BAGUIO CITY—The 14th Division of the Court of Appeals on Friday affirmed the decision of a local court dismissing the complaint for infringement of copyright by the Filipino Society of Composers, Authors and Publishers Inc. or Filscap against a local restaurant owner for lack of merit.
In a 13-page decision signed by Associate Justices Leoncia R. Dimagiba, Ramon R. Garcia and Henri Jean Paul B. Inting, the CA agreed with the ruling of Judge Cecilia Corazon Dulay-Archog of the Regional Trial Court Branch 6 in Baguio City that the Filscap appeal lacks merit.
Filscap had sought to collect intellectual property rights fees from ADREY Inc., owner of the Sizzling Plate restaurants here, for playing music from local radio stations broadcast over its speakers.
Filscap is the holder of deeds of assignment to collect royalties on behalf of Filipino artists and is authorized by the American Society of Composers, Authors, and Publishers and Broadcast Music Inc.

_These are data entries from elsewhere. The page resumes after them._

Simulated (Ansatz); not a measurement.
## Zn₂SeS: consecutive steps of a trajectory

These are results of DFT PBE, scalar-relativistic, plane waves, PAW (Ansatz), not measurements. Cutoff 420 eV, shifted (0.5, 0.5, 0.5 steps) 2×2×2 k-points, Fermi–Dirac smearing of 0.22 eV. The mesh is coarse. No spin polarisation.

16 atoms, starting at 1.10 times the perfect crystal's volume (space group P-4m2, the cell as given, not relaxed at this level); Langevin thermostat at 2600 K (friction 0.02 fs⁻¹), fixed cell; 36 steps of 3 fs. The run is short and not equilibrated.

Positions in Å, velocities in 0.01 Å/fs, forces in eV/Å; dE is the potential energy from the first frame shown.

The court said considering that under the Intellectual Property Code, “the scope of a copyright is confined to literary and artistic works, which are original intellectual creations in the literary and artistic domain protected from the moment of their creation, and such works include musical compositions with or without words.”
Further, the copyright owner “has the exclusive right to carry out, authorize or prevent certain acts, including the public performance of copyrighted musical works, hence, any person infringing a right protected under the IP Code shall be held civil and criminally liable.”
“There is no issue with regard to Filscap’s right or authority to issue license and collect license fees for the public performance of local musical works of member composers, lyricists and publishers, as well as, the public performance in the Philippines of foreign musical works under the repertoire of its affiliate foreign performing rights societies,” the appellate court said. Dexter A. See
“It is also undisputed that ADREY Inc., owner of the Sizzling Plate restaurant, was operating radios in its establishments with speakers, which are turned in to local AM radio stations,” it added. “The evidence on record also reveals that based on a series of monitoring reports of Filscap, some of the copyrighted musical works performed via radio in the said establishments are under its repertoire.,” the decision added.
The CA noted that ADREY Inc. admitted that it did not obtain any license from Filscap for the playing of the radio over speakers in its establishments, believing that it does not need to secure the same.
The decision pointed out it is undisputed that Filscap was granted authority to collect license fees for the playing of foreign copyrighted musical works by the Broadcast Music Inc. and American Society of Composers Authors and Publishers, and the foreign societies have their own rules pertaining to those who are required to pay license fees and those who are exempted based on the United States copyright laws.
Based on BMI and ASCAP rules, any food service and drinking establishments that is 3,750 square feet or larger must secure a license for the public performance of musical works via radio and television.
If the establishment is using television, it must secure a license based on the condition that it has more than four television sets, it has more than one television set in any room; if any of the television sets has a diagonal screen with size that is greater than 55 inches; if any audio-visual performance is communicated by means of more than six loud speakers or four loud speakers in any one room or adjoining outdoor space or if there is any cover charge.
As to the use of radio sets, it must secure a license of the conditions apply such as if it has more than six loud speakers; it has more than four loud speakers in any one room and adjoining outdoor space; if there is any cover charge and if there is musical on hold.
Per ANDREY Inc., the CA stated the total area, seating capacity and number of speakers of its restaurants, the same will fall under those exempted from paying license fees. In fact, the court noted the three Sizzling Plate restaurants do not have television sets, only two speakers per branch.
Each branch has also less than 3,750 square feet space with a seating capacity of 100 persons only. Thus, said restaurants are within the exempted establishments which BMI and ASCAP could not collect from in the US pursuant to its own rules and the US copyright laws.
“Concomitantly, Filscap’s right to collect license fees as the attorney-in-fact of BMI and ASCAP must also be subject to the rules and limitations imposed by BMI and Filscap. It must not go beyond nor deviate from its authority,” the decision stated.
The CA quoted the decision of the US Supreme Court in the case of 20th Century Music Corp., which stated that copyrights that were received over the radio at a food shop, which was tuned in at a local station licensed by ASCAP to perform the songs, was not an infringement of the company’s copyright act to perform the copyrighted work publicly for profit, since the radio reception did not constitute a performance of the copyrighted songs.
“To rule otherwise would be tantamount to prohibiting the people from switching on their radios,” the court said.
The US Supreme Court further held that the same is highly inequitable because “the alleged infringer would have no way of protecting itself from liability except by keeping its radio turned off and to hold that all of the alleged infringers perform every broadcast of musical compositions would also authorize the sale of an untold number of licenses for what is basically a single public rendition of a copyrighted work,” the CA noted.